After the Fukushima reactor incident in 2011, the internet has been scrambling to publish articles about radiation in the Pacific Ocean. Japan has been hardest hit by this disaster, with farmers losing crops and livestock, scandals of employment stemming from the cleanup, and even sanctions from Canada refusing imported seafood from the region. Currently the Fukushima reactor spills 300 tons of radiated water daily into the Pacific Ocean. Can this radiation reach our local rivers, lakes, and streams?

In October, I started my search with one question: Has anyone tested a water sample from Utah rivers and lakes for radioactive contamination? In short, the answer is no.

Recently a video was broadcasted of a gentleman and his Geiger counter in Pacifica State beach, an eleven and half hour drive from Salt Lake City (click here to watch video). This video shows that the radiation is three times greater at the water line than in the parking lot, a five minute walk away. Alarming? Yes, but what does this mean?

My interviews with the Environmental Protection Agency (EPA), the Department of Environmental Quality (DEQ), and the Nuclear Emergency Tracking Center (NETC) shed some light on what these readings are, and the public accessibility to monitoring services.
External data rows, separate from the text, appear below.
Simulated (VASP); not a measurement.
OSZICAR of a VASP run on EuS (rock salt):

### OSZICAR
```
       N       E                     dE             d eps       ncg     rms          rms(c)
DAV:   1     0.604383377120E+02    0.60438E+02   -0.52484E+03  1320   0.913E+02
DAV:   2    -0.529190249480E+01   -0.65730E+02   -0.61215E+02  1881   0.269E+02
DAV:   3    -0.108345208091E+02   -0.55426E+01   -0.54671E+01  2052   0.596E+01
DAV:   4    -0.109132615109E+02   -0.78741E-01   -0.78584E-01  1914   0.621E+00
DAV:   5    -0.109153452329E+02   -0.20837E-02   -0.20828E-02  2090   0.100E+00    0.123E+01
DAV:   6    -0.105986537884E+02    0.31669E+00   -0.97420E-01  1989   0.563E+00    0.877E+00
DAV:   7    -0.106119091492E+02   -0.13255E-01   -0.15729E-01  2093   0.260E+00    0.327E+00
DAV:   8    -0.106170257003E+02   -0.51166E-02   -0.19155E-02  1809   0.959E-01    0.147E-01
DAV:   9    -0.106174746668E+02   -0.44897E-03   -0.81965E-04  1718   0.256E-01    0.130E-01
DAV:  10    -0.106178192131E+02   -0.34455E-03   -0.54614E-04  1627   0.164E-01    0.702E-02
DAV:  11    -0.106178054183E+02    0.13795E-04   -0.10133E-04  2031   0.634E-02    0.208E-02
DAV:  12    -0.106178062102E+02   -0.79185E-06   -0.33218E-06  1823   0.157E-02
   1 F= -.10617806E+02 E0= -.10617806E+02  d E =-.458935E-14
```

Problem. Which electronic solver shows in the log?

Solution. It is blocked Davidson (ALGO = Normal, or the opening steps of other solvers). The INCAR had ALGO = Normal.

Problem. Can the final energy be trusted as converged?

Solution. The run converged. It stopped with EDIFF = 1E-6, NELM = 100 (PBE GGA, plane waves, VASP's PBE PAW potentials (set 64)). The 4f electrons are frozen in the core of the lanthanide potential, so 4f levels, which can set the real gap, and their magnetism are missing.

I first spoke with the founder of the NETC, Harlan Yother. The NETC is a private agency that monitors and reports radiation levels in real-time throughout the United States, select areas of Japan and Australia, and a single site in Monfalcone Italy - using both government monitoring sites and volunteer stations. Salt Lake City has an EPA-sponsored monitoring station that can be viewed on this site and which reports RADCON (Radiation Condition) levels accurately.